The integration is based on MongoDB’s Apache Spark connector, which allows MongoDB to be queried using Spark SQL and the Spark DataFrame APIs. But the Databricks integration goes further, extending all the way into the UI: Simply by clicking on the “Data” left navbar item and the “Add Data” button that results, Databricks developers can pick MongoDB as a data source. These steps are shown in the figures below.
Upon clicking the MongoDB data source option, Databricks developers are immediately placed into a sample notebook with code pre-written to query MongoDB. I was able to get all of this working in my own Azure Databricks environment, and all the figures in this post are screenshots I took myself, from my own machine. So I can validate that once connectivity is established, users are able to query data in MongoDB using just their Spark SQL and DataFrame skills, then visualize that data in the notebook.

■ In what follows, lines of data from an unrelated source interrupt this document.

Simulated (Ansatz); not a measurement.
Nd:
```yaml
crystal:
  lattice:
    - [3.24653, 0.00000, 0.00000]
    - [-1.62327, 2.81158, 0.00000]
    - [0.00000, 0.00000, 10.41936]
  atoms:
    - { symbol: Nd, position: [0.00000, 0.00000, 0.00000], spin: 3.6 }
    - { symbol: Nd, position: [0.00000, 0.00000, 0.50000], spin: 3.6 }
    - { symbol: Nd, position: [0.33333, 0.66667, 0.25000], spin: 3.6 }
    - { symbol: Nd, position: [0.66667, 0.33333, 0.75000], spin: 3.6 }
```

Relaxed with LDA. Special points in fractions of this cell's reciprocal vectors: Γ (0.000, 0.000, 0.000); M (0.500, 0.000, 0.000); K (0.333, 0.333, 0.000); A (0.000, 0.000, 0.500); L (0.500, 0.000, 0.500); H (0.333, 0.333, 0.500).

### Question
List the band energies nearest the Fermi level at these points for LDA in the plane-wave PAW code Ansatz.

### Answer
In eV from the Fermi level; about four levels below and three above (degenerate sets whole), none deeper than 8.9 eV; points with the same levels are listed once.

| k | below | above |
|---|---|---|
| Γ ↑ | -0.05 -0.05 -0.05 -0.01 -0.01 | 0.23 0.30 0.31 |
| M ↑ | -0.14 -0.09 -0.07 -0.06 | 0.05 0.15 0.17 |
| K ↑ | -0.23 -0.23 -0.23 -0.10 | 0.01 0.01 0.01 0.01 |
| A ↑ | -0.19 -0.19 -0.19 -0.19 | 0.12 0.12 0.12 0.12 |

Special features in MongoDB make even more powerful analyses possible. For example, aggregation pipelines and their unwind and project stages can together flatten the hierarchical data in a MongoDB document into a tabular structure more familiar to data analysts. This technique is explicitly demonstrated in the sample notebook and shown in the figure below.
The notebook also shows how the aggregated data can be written to managed Spark tables in formats like Delta Lake and even written back to new collections in a MongoDB database.
Where Are the Lines Drawn?
The ability to query data in MongoDB does beg the question of whether SQL can serve as a complete substitute for MongoDB’s own API and query language, MQL. The availability of MongoDB’s analytics nodes might suggest a data warehouse or lakehouse (including Databricks’) isn’t necessary. These overlaps with dedicated analytics platforms make it necessary to iron out where to use what.
Here’s Andrew Davidson’s take: “We definitely don’t see developers moving away from MongoDB’s query language for a variety of reasons. But we think of all of our companion personas…professionals of data, data engineers or data scientists using Spark, some of those people we expect to just run Spark directly against MongoDB using the Spark connector. And some of those people we expect to feel less intimidated, essentially, if they could take advantage of SQL. And we’re not opposed to that.”
Mongo sees the world of analytics on operational data as falling into a few key scenarios. The first, which the company dubs “In-App Analytics,” involves providing analytics capabilities in the app, sometimes referred to as embedded analytics. The idea here is to provide contextual analytics to application users without forcing them to move to dedicated BI platforms. MongoDB’s native APIs are most germane here.
The second area, which the company calls “Real-Time Business Visibility,” entails exposing data in the operational database to analysts for external analytics. This is where SQL access and analytics nodes work best, as their combined use optimizes access for analysts without burdening the operational database infrastructure.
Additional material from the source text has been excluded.